The term globalization, has a very wide and many aspects. Globalization means the spread of knowledge, culture, technology and communication all over the world. Globalization embrace many things, such as economic, politic and even law. Globalization that occured in this millenium, really affect the citizens. The people quickly influenced by it and globalization somehow create a new lifestyle.
Globalization itself has many positive effects but also negative side of it.
Globalization can give benefits such as easier to get information from all
around the world since media, technology and internet has spread rapidly and
accessibly. But then, there’s also a negative effect of globalization like
‘westernization’, in which Indonesian citizens influenced by the life of the
western. It will gradually lose the identity and also the state sovereignity.
Here the globalization and its impact on economy. Globalization can be used as
a instrument for the superpower states to increase their presence in the world.
Powerful and rich countries and can indirectly control the world economy. This
makes smaller countries or developing countries difficult to compete.

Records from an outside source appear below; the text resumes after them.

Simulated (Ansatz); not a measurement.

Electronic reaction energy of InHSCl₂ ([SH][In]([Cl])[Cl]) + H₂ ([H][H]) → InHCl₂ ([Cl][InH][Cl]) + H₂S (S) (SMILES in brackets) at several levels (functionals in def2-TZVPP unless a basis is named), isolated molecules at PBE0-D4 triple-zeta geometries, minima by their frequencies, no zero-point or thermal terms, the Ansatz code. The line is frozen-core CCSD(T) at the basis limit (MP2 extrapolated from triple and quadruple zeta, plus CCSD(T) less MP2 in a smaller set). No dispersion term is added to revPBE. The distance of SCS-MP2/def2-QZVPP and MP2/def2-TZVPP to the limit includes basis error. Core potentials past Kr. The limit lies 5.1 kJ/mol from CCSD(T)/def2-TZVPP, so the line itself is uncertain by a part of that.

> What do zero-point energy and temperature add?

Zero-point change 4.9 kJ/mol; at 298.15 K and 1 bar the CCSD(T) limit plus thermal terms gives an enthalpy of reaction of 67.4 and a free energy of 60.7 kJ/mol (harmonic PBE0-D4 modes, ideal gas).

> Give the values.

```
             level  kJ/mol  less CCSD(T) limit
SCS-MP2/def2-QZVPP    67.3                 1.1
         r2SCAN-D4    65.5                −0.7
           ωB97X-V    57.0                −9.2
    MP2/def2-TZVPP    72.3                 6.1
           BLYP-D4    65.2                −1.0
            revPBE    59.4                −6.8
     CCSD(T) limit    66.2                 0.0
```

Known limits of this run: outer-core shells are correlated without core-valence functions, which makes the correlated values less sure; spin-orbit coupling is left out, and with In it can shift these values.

Globalization can be a new form of modern capitalism.
Globalization in the economic field can be regarded as a process that involves
trading countries in the world and form a large market over countries. While
globalization occurs, the boundaries of a country will increasingly blurred.
The good effect is domestic products can be brought to the international
market. But otherwise, the entry of foreign products in the national market
could threaten the existence of local products in a country.